The calling card of the Thway Thauk Apwe – a red circle depicting a warrior holding two swords [Supplied]

“Those who openly advocated for the NLD before the last general election… are all now living with anxiety and fear because they could be victims of violence at any time,” said a Mandalay-based activist who requested anonymity for safety reasons.

The NLD won a landslide victory in the elections of November 2020, but the military refused to recognise the result, instead seizing power in a coup. When the country erupted in mass protests, the new regime killed hundreds, and opponents of the takeover turned to armed revolt.

The military leadership, which calls itself the State Administration Council, is struggling to assert control over the country and is stretched thin fighting wars on multiple fronts. Amid the chaos, shadowy pro-military groups have begun emerging, like Thway Thauk and paramilitary militias known as the Pyusawhti.

The Mandalay activist said Thway Thauk is believed to be linked to the ultranationalist Buddhist hardline group Ma Ba Tha, which was banned under the NLD, and infamous anti-Muslim monk Wirathu. He said this “poses a great concern to those of other religions, especially the Muslim community”.

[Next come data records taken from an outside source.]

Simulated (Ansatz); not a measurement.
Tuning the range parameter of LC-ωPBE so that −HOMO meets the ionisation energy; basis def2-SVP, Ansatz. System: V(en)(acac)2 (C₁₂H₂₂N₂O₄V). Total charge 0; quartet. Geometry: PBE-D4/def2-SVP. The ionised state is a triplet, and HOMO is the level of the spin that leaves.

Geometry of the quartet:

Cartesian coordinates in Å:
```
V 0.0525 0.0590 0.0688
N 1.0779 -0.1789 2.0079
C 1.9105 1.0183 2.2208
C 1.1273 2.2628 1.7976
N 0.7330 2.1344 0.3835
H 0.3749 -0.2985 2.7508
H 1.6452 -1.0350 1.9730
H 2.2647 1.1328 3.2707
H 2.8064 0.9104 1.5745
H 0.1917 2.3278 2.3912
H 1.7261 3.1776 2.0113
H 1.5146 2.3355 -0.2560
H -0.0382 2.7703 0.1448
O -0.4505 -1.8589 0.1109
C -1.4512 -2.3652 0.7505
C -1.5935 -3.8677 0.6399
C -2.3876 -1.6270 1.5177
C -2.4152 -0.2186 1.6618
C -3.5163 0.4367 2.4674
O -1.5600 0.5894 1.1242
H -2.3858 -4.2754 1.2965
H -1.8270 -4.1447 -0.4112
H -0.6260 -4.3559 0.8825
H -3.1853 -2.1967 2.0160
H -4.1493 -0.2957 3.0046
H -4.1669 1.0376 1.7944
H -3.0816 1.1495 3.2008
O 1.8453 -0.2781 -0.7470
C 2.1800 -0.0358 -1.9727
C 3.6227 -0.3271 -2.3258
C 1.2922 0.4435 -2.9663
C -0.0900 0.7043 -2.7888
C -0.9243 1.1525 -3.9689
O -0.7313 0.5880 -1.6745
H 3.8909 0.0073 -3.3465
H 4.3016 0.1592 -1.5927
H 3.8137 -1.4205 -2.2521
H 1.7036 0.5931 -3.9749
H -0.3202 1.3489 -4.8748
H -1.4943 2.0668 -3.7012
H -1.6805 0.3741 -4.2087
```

Wirathu, a member of Ma Ba Tha, was one of the most vocal supporters of the military’s violent crackdown on the mostly Muslim Rohingya, which has since been labelled a genocide by the United States and some human rights groups. Wirathu was arrested for sedition shortly before the 2020 election, but was released after the military seized power.

While Thway Thauk was launched in Mandalay, it appears to have become operational in Yangon as well, the country’s largest city and former capital. The Burma Human Rights Network (BHRN) said that on May 20, a Muslim girl and her uncle were killed by Thway Thauk “thugs”.

Kyaw Win, executive director of BHRN, said the original target had been the girl’s brother, whom they believed to be a supporter of the National Unity Government, an administration set up by elected lawmakers in defiance of the coup. When the brother escaped, Thway Thauk decided to kill his relatives instead.

Kyaw Win told Al Jazeera he was afraid the groups could “trigger an anti-Muslim situation”.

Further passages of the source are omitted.